Seven Kingdoms II (PC)


Have you ever heard hard-core history nerds start debating which civilizations could have kicked which civilization’s butt? It starts with military technology and tactics but inevitably spills into what someone saw on Deadliest Warrior that one time. This game is the end all be all of which civilizations could have kicked with civilizations’ butt. Complete with war machines certain civs never discovered and playable monstrous races. I’m certain this game will put all those arguments to rest!


Seven Kingdoms II was developed by Enlight Software, designed by Trevor Chan, and published by Ubisoft. Trevor Chan was a programming consultant for an airline sales system when he started his game development career with Capitalism and Seven Kingdoms. Chan and Enlight are still making games today, with a new Seven Kingdoms being planned and a new Capitalism game in development right now.

Seven Kingdoms II: The Fryhtan Wars was released on July 31st, 1999. It’s competition was Dungeon Keeper 2 (PC), System Shock 2 (PC), and Croc 2 (PS1).


It’s difficult to imagine a world before commercialized sequels. Where sequels were meant to represent the success of a good product instead of an inevitability of the industry. I adored the first Seven Kingdoms when it came out and the idea that there would be another game that was bigger and better blew my mind. The only sequel series I had experienced was through Super Mario All-Stars pack, I didn’t even know that Super Mario World and Super Mario Bros looked that different. In short, I was completely unprepared and surprised by the graphical update between Seven Kingdoms games and the idea that games could be refined and improved for generations to come… yaaaay…


What is this sequel wizardry!?


Seven Kingdoms II is a real time strategy game in the vein of Ages and Empires. Your goal is to vanquish your enemies via conquest, diplomacy, and/or cloak and dagger spying. To this end you manage resources such as food, gold, people, and reputation — and hoo boy, is reputation important. If you run out of any of those then you’re gonna have your bad time. Human civilizations can also discover new technologies to improve soldier stats, create war machines that take less time to train than soldiers, espionage abilities, and industrial capabilities. Your goal is to be the last kingdom standing, in most circumstances.
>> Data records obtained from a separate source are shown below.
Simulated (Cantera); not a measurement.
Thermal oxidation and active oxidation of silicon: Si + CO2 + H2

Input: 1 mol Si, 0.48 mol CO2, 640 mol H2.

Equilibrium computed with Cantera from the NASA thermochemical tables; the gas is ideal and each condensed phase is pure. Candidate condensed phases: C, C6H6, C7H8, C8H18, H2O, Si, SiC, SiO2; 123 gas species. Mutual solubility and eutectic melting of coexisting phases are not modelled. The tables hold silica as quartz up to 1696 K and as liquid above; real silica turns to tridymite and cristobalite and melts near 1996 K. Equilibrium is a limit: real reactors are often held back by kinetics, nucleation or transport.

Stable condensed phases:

The big innovation for this game over the previous installment is that the monstrous Fryhtans are no longer simply marauding creatures, they’re now playable kingdoms or Kwyzans. If all that diplomacy and spying junk didn’t interest you then you can Conan this shit and crush everyone. In ways including but not limited to, sapping natural resources, killing civilians, and enslaving towns — I did mention they were literal monsters right.


With giant spooky lairs, and bizarre structures the Fryhtans offer a completely different way to play.

Shockingly, the latest editions being offered by Steam and Good Old Games still have functioning multiplayer so it’s totally possible to comp stomp with your friends or go toe to toe with them.

The Gush

The learning curve in this game is pretty steep — it’s not Dwarf Fortress or anything — but the tutorials, hints, and scenario editor give the player enough room to experiment and learn. It takes some time but you’ll get the hang of it.

You can actually deploy your spies now! In the original Seven Kingdoms if you tried to infiltrate an enemy kingdom with spies they’d typically get apprehended and executed before they even took their first step… somehow. Now they’ll get as far as the gates of the enemy fort before there’s even a chance of them being discovered. So have fun bribing and backstabbing your way to victory.

The bizarre Fryhtan tech might seem unwieldy at first but once you learn how it works you can unleash your inner monster. Fryhtans don’t engage in diplomacy they only extort and destroy. Playing them is a total rush.

The Kvetch

The campaign for this game is overall unenjoyable. Every campaign is randomly generated with randomly generated scenarios. You have to face down a bunch of Fryhtan Kwyzans and a rival human empire. The effect of randomness can change things immensely and it makes the campaign feel arbitrary. I just wish my actions could snowball my empire and give me mounting power. It certainly doesn’t help that it’s super freaking hard.


Some Fryhtan missions can begin and end with getting completely overpowered and crushed.

I don’t know what’s wrong with the Fryhtan pathing but it’s a huge problem. Your monstrous armies will generally meet defeat because half of them were back at the lair picking their nose or just bumping harmlessly into each other.


These pathing problems are alleviated by ranged attacks but not all Fryhtan species can attack from a distance.

A minor quibble but why do my counterspies dying count against my reputation? It makes sense to be disreputable for infiltrating an enemy kingdom but having some secret police-men keeping an eye out for enemy spies dying in an earthquake should not mar my good name — I mean, I do have 11 assassins ready to kill the enemy’s king but no one needs to know that.

The Verdict

It’s an older game but it was state of the art for 1999 and it’s cheap now. You can get it on Steam or from Good old Games for $10 — GOG even offers a bundle for both Seven Kingdoms games. I started playing this game around 2004 and I’m still playing it today so I would say that it’s worth a look-see if you’re into this sort of thing.